Guzmán López is just one of El Chapo’s many children, and is wanted by authorities in both Mexico and the United States. In February of this year, US authorities indicted him and his brother, Joaquín Guzmán López, on drug conspiracy charges.
InSight Crime Analysis
After the sheer mayhem that spread throughout Culiacán, there should be no doubts about just how strong the Sinaloa Cartel remains in the absence of El Chapo.
In a matter of hours, the group exerted near total control over Sinaloa’s bustling capital city, using burned out cars and roadblocks to monitor who was coming in and out of the city as they radioed in reinforcements from neighboring municipalities to join in on the battle.
In one video, supposed Sinaloa Cartel members appear to outnumber and outgun members of Mexico’s army, who are seemingly unable to establish control of the situation.
In El Chapo’s absence, the Sinaloa Cartel has experienced some internal strife. His sons, namely Guzmán López, Iván Archivaldo, and Jesús Alfredo, known collectively as “Los Chapitos,” are presumed to be in conflict with Ismael Zambada Garcia, alias “El Mayo,” one of the final members of the group’s old guard who may be looking to get rid of them.
The brothers have also been at odds with their uncle, Aureliano Guzmán Loera, alias "El Guano," over the group’s operations.
Nonetheless, the Sinaloa Cartel was united enough to mobilize and come to the rescue of Guzmán López. The group remains one of Mexico’s most powerful organized criminal organizations, in large part because of its horizontal distribution of power and decision-making authority.
SEE ALSO: Sinaloa Cartel News and Profile
The fact that cartel operatives were able to overwhelm security forces and compel authorities to release Guzmán López also speaks to just how poorly the government’s operation in the area was planned and carried out. There appears to have been a severe lack of coordination between local, state and federal forces. This ultimately put residents and law enforcement at risk, prompting the decision to abandon Guzmán López’s capture altogether.
In the past, operations to capture some of Mexico’s high-level targets, such as former Gulf Cartel leader Antonio Ezequiel Cárdenas Guillén, alias “Tony Tormenta,” were carried out by elite units equipped with superior firepower.
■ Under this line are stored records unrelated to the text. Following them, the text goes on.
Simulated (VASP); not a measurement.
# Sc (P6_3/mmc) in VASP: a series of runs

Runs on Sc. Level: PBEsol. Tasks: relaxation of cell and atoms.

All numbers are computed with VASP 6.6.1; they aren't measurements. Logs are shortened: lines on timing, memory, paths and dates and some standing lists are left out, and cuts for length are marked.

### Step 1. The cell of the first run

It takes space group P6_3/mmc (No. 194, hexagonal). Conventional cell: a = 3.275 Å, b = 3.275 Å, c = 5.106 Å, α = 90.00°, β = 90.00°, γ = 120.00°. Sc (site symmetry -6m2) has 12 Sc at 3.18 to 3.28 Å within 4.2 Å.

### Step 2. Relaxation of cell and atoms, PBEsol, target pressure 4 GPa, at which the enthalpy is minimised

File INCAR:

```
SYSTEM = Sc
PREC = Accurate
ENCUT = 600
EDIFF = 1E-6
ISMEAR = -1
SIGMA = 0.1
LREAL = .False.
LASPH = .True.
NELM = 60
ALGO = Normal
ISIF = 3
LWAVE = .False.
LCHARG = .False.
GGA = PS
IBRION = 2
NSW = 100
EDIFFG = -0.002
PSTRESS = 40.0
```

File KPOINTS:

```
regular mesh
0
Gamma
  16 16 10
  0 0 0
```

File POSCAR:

The havoc wreaked in Culiacán is the culmination of a week defined by deadly violence and the lack of a clear government plan to combat it.
On October 14, at least 14 Michoacán state police officers were killed in an ambush presumably carried out by the Jalisco Cartel New Generation (Cartel Jalisco Nueva Generación -- CJNG). The next day in neighboring Guerrero state, 14 suspected criminal actors were killed in an alleged shootout with security forces, although the lopsided death toll has raised questions about the excessive use of force.
With the ability of one of Mexico’s strongest criminal organizations to launch a targeted attack against government officials to free one of its members -- and win -- the López Obrador administration will now hear howls to bring the cartels under control and to develop an effective security strategy.